Thursday, January 15, 2015

Reason #1 Why You Should Come To Handworks 2015


After working for the better part of the last two months on my own case for sharp tools, I have a completely different view of Studley's chest. The man was an animal. I don't mean a lion, or a tiger, or even a Tasmanian devil of woodworking. He was a mythological woodworking beast. If Studley was Greek, and ancient, he would be Daedalus, or a Cockatrice. Or both. A god of skillful craftsmanship that can kill you with a look.

I saw Studley's chest and bench. And I lived.

As I worked the lid of my case for sharp tools, I tasted, albeit briefly, of Studley's obsession with perfection, both in design and execution. Although not built in the same style, or using the same materials, I constantly was called back to the gothic arches, the flawlessly inlaid pearl, the crisp fair chamfers, the silver retaining levers, the subtle fluting of ebony spheres. And I realized that no one, to my knowledge, has reached the level of Studley's tool chest in over a century since Studley's passing. If you're out there, and have somehow completely squashed your ego, let us know. Both about your work, and your incredible self-control.

I've made difficult projects before. Three-dimensional stuff with inlay, incredibly fine fretwork in bone and ivory, geometric parquetry, chicken ala king. But something about this chest lid gave me a new found respect and admiration for Studley. His chest isn't simply an incredible piece of woodworking. Its a look into the human mind. A glimpse of the creative energy that has its origins in something beyond this world, beyond science, beyond a lump of fat between our ears, beyond our capacity for explanation.

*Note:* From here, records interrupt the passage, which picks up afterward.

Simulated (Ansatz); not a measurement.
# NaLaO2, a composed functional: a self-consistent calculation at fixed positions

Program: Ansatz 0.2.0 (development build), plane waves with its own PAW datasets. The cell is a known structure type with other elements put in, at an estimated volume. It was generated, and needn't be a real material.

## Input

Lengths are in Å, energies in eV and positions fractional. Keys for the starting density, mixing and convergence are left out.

I realized that the Studley chest isn't about woodworking. It isn't about Henry Studley. It's not even about the tools. It's about us. People. About the incredible capabilities that lie deep within us, that we're only just slightly aware of. Studley's chest is a germ of creativity that sprouted into something that we can all participate in.

If you want to harvest a seed from Studley's garden, I suggest you do everything humanly possible to get yourself to Cedar Rapids on the weekend of May 16, where the Studley tool chest and workbench will be on display, likely for the last time in all our lives.


  1. Excellent post. The Studley chest is an inspiration to a lot of woodworkers. It motivates me to examine the level and quality of my own work. The dividers pictured in the post looks like the work of Seth Gould.?? He does pretty inccredisble work too.

  2. The most inspiring and thought provoking post I've had the pleasure to read in quite some time! Even better, I only just realized the almost cryptic, double meaning of the title. Here I thought you were just building "a case" in the legal sense, for having sharp tools, but lo and behold, the pictures are retreating and I can feast on the literal meaning of the title! Well done Jameel, as usual.

    1. I was obviously referring to your other posts that tie into this one. My mistake.

  3. Couldn't agree more, Jameel. The chest is a symbol for what we as a species are capable of.

  4. I believe everyone remembers where they were when they first saw the Studley tool box on the back of Fine Woodworking. And most of the time, whenever someone starts to talks about the "Tool Box" it begins with a story about the back cover of Fine Woodworking and the effect it had on them. And everyone's story is about the same, how they stopped whatever they were doing and focused on the picture and the box. Anyone, ANYONE who works with wood and their hands will be/was mesmerized by this picture, and usually their first thought will/would be WOW or a cuss word or two. And now years later, the "Box" still has the power to Wow people.
    I traveled to Iowa to see this tool chest in person. I had was something I just had to do. And all I could do was stare. And wonder. It was everything I thought it would be and more. The new pictures are way cool, but in 3D the box is alive and has a power onto itself. This box has so many unanswered questions. My wife who, likes to humor me, looked at it and say, "Wow, that's pretty cool, I'm glad I got to see it." Another person in the crowd said, "My son bought me my ticket, I didn't realize what a big deal it was gonna be." Yes, it is a big deal. Studley set a bar, he set it very high, and even now after all these years, he's saying to all of us, "This is what I can do, what can you do?"